Leaf Type: Pu-erh
Where to Buy: Chicago Tea Garden
Origin: China, Yunnan Province
Harvest: Spring 2005, cave-aged until 2010
Taste: Very strong and earthy, capturing the essence of shu pu-erh.
Behind the Leaf: Though I have never had the pleasure of actually smelling a camel’s breath, these mini-tuocha smell … like what I assume a camel’s breath would smell like. Don’t let the name (or that description) put you off though. These pu-erh tuocha steep up a sturdy, dark, and intense liquor, producing a somewhat briny drink. The longer you steep it, the darker it will get– this is a tuocha you can leave in your pot and add water to throughout the day. These pu-erh tuochas are cooked or “ripened” pu-erh (shu).
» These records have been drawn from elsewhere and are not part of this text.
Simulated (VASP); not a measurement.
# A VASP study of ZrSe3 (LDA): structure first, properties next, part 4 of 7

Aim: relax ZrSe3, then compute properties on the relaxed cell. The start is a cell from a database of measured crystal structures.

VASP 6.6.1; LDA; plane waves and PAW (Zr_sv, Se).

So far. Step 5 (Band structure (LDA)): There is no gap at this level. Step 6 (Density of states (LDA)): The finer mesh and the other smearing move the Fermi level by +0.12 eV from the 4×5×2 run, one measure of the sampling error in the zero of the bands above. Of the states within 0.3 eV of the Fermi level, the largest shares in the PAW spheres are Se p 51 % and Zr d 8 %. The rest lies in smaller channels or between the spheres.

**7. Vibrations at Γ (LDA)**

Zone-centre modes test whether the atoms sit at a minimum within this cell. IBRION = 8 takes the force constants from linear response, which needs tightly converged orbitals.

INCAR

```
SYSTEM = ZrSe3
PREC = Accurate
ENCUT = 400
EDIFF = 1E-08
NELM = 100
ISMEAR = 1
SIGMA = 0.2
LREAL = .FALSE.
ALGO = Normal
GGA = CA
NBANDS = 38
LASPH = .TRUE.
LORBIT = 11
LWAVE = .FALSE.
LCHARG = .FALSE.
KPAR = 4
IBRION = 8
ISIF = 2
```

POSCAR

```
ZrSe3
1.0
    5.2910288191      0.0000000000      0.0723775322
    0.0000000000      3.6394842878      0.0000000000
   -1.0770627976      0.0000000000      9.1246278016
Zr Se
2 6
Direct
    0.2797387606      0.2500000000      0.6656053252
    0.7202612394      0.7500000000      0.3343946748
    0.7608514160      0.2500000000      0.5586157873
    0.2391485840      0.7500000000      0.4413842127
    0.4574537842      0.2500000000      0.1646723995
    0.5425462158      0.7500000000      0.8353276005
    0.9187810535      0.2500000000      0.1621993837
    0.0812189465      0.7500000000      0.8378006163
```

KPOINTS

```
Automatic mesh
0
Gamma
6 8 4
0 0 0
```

I’ve had this Pu-Erh cake for a while now. It was sent to me by a tea friend on Steepster, but to be perfectly honest, I was afraid to try it. It’s the name. I mean… drinking “camel’s breath tea” didn’t exactly appeal to me.
But really, if this is how camel’s breath tastes… it’s not all that bad. Quite tasty, actually, even if it is kind of unsettling for me to admit that I like the flavor of something called “Camel’s Breath.”
The aroma… well, it’s special. I can see why it’s called Camel’s Breath. It is strong, earthy and brine-y. A rather intense fragrance, to say the least. However, when steeped for short steeps in my gaiwan, the flavor isn’t nearly as intense.
It is an earthy flavor. It is brine-y. Even slightly fish-like. But, beyond those flavors, there is a sweetness that is just as strong, if not stronger, than the earthy, brine-y taste. And with subsequent infusions, I find that the sweetness develops. The second group of infusions (brewed in my gaiwan, I do a quick rinse, then after the rinse is discarded, I combine the next two infusions in one teacup, and then the next two are combined in the next group of infusions, and so on…) produced a slightly stronger flavor that was even more sweet than the first.
Using this short-steep method, I find that the flavor is relatively mellow in comparison to the aroma. It is a remarkably smooth brew without any hint of bitterness and no astringency. A very pleasant cup despite it’s rather intimidating name.
Moral of this review: Don’t judge a tea by its name, and don’t allow that name to influence your tasting decisions.